Sculpted over centuries by the waters of Rocky Creek into a myriad of fissures and shallow ravines, the "Rocks" is a haven of unique habitats for globally rare and endemic plants and animals. There are more than 525 species of plants found at the site, 26 of which are rare.

The 1,534-acre preserve protects a rugged sandstone outcrop that extends for approximately four miles in southeastern Georgia. The rock system is the largest single extrusion of the Altamaha Grit, a band of subsurface sandstone that underlies about 15,000 square miles of Georgia's Coastal Plain. This preserve is one small piece of a remarkable landscape that covers approximately 3,5000 acres in southeast Georgia.

The federally threatened eastern indigo snake and state threatened gopher tortoise are found here as well as over 100 species of birds, which either nest or migrate through this landscape. The Nature Conservancy now manages this land using prescribed fire to enhance the longleaf pine wiregrass community and the many rare plants and animals that depend upon this habitat.

The Forest Legacy Program is a partnership between the United States Forest Service (USFS), state governments and private landowners that identifies and protects ecologically important forest habitat which is threatened by possible development or unsustainable practices. Program objectives are met through land acquisition or the use of conservation easements, which protect working forests while meeting important conservation goals.

"The Nature Conservancy has enjoyed close partnerships with the U.S. Forest Service and individual state governments on Forest Legacy projects, sharing common goals of protecting critical forest habitat and saving each state's own forest legacy for its citizens," said Scott Davis, state director for the Tennessee Chapter of The Nature Conservancy. "We now urge Congress to finish the budget for Fiscal Year 2003 and to support increasing levels of funding for the Forest Legacy Program in FY2004 and in years to come so that we can turn these goals into realities."

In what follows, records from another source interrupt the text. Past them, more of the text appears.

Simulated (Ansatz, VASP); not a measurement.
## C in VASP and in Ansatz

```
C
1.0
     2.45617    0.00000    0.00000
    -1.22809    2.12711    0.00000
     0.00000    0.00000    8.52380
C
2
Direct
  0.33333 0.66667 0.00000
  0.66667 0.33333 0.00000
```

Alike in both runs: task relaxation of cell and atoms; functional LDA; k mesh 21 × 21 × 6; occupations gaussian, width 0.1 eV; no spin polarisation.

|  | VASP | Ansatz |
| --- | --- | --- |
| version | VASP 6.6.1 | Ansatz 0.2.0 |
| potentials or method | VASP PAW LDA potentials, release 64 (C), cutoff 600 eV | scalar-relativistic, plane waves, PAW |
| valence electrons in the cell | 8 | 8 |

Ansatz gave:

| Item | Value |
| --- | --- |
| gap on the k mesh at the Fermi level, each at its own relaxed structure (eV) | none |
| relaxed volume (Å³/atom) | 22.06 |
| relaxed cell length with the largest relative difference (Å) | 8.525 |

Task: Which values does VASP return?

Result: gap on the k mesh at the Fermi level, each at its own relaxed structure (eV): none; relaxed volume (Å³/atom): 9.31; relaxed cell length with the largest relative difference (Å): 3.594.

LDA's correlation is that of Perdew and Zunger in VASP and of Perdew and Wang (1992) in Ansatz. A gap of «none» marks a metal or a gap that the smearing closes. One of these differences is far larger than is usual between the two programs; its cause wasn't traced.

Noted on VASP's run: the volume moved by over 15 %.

The Bush Administration's Forest Legacy Program budget is part of the larger Fiscal Year 2004 funding bill for the Department of the Interior and the US Forest Service.

The Nature Conservancy is currently waiting for a Congressional vote to appropriate funds to its proposed Fiscal Year 2003 Forest Legacy projects which will protect over 110,000 acres in Delaware, Georgia, Hawaii, Maine, Massachusetts, Minnesota, New York, North Carolina, Rhode Island, Tennessee, Utah, Virginia and Wisconsin.